ACA News Update
It's been a very busy summer here at the ACA; we've had trouble fitting in any fishing at all. Here's a run-down of the latest news from the legal department.
Taf Fechan, Mid Glamorgan
Another case against United Utilities, our 4th in the past 12 months, has been settled with the water company agreeing to pay Merthyr Tydfil Angling Association £25,000 in compensation following a pollution of the River Taf Fechan in Mid Glamorgan. In August 2006, a large quantity of aluminium sulphate was flushed into the river from the Pontsticill Water Treatment Works, which UU operate on behalf of Dwr Cymru/Welsh Water. The pollution turned the water white for at least 5km downstream of the works and killed approximately 23,000 fish, including wild brown trout, bullheads, stickleback and pike, as well as wiping out uncountable numbers of invertebrates.
For 6 years before the pollution MTAA had worked hard to improve the river, investing money and volunteer labour to improve the habitat. In 2004 the club's Taf Fechan project was 2nd place in the Wild Trout Trust's prestigious conservation awards. By the time of the pollution numbers of wild Brown Trout had increased significantly to a level where anglers from all over the country and overseas came to fish. The fishery was described as 'the jewel in the crown' of the club's fishing. According to the EAW, it is estimated that the river will take between 6 and 12 years to recover.
The Environment Agency Wales (EAW) successfully brought criminal prosecutions of both UU and Welsh Water in September 2007. They were fined a derisory £16,500 in total and ordered to pay costs of just over £4,000 to EAW. Although Welsh Water paid £22,000 towards restocking in June 2007, MTAA asked the ACA to bring a civil claim on its behalf against UU for loss of amenity. UU admitted liability and this week agreed to compensate the club with a further £25,000 before the case went to trial.
River Dyfi, Powys
Following an investigation by the ACA into the conduct of trackside embankment works alongside and indeed on the bed of the River Dyfi near Machynlleth, the ACA issued pre-action disclosure proceedings against Network Rail. The works involved the temporary diversion of the river but has meant the loss of key pools in an old meander loop in the river. Subsequent to the disclosure proceedings, Network Rail made an offer, albeit without admission of liability, of £10,000 to the New Dovey Fisheries Association and has undertaken to consult more fully with the NDFA on any future railway-related works along the Dyfi.
River Exe, Devon
The ACA has taken up a case on the River Exe in Devon after Exeter City Council left sluice gates open at Trews Weir in July of this year. The gates were only supposed to be opened for planned one-day works but were accidentally left open for a further 10 days, effectively stopping salmon migrating upstream. The claim is on behalf of the River Exe and Tributaries Association and the River Exe Foundation.

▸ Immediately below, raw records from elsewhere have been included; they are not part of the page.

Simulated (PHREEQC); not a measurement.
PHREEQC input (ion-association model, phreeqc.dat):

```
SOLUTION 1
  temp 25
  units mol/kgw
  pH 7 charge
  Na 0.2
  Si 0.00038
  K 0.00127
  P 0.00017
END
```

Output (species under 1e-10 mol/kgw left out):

Faringdon Estate, Oxfordshire
The ACA is investigating repeated sewage pollution incidents on the Faringdon Estate in Oxfordshire. Following periods of heavy rainfall, foul water from the mains sewer, which passes under the estate grounds, has been entering the fishing lake via a blown manhole cover and has so far killed 60 carp. Thames Water has carried out a number of investigative procedures in order to identify the cause of the continued pollution but the problems continue.
River Eamont, Cumbria
We have finally secured a trial date for our appeal against United Utilities for pollution of the River Eamont: Monday 5th January 2009. While you are nursing your New Year hangover, spare a thought for our legal team who will be fighting the good fight in Cumbria. We are determined not to lose this important case, which went against us in the first round.
The ACA in Scotland has referred SEPA to the Scottish Information Commissioner for its failure to disclose SEPA and third party witness statements. The complaint relates to a spillage from Scottish Water's Allers Sewage Treatment Works on the Rotten Calder (a tributary of the River Clyde) which killed many hundreds of fish, including trout and juvenile salmon, on waters fished by the East Kilbride Angling Club. A claim has been submitted to Scottish Water.